The company is trimming investment after capacity expansions as higher soda taxes are set to weigh on demand in Mexico.

Overview

  • Coca‑Cola FEMSA reported Q4 2025 revenue of 77,750 million pesos, EBITDA of 18,169 million, operating income of 13,702 million and net income of 7,501 million, beating forecasts as shares rose about 4% on the BMV and ADRs gained roughly 3.5%.
  • Quarterly volume reached 1,093 million unit cases, up 1.3% year over year, with the CEO noting record December levels across the company’s four main operations.
  • Management guided 2026 capital spending to 7–7.5% of revenue, likely near the low end, following completed expansions in Mexico’s southeast and in Brazil; 2025 CapEx was 8.2% of revenue (about 23,923 million pesos).

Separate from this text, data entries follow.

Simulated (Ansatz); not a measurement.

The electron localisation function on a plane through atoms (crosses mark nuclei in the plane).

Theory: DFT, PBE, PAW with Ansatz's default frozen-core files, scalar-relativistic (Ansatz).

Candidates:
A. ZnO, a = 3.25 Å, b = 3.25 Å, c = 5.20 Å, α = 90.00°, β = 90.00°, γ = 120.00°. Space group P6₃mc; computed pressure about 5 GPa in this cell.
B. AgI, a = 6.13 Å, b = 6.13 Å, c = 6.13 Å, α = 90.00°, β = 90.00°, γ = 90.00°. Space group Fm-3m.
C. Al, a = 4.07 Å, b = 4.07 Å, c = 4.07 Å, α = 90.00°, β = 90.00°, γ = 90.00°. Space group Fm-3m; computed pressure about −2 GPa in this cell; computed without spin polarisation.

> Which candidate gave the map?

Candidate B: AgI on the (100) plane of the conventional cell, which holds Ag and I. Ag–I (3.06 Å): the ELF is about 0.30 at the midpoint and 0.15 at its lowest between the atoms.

  • The company expects low‑to‑mid single‑digit volume declines in Mexico in 2026 as price increases offset higher IEPS, now 3.0818 pesos per liter for sugary drinks and 1.50 pesos for non‑caloric beverages, with pricing moves to be taken cautiously and informed by 2014 tax lessons.
  • To counter pressure, KOF plans to lean on revenue management, FIFA World Cup brand exposure and digital initiatives, while full‑year 2025 results showed revenue up 4.3% on higher price per case despite a 1.8% volume drop.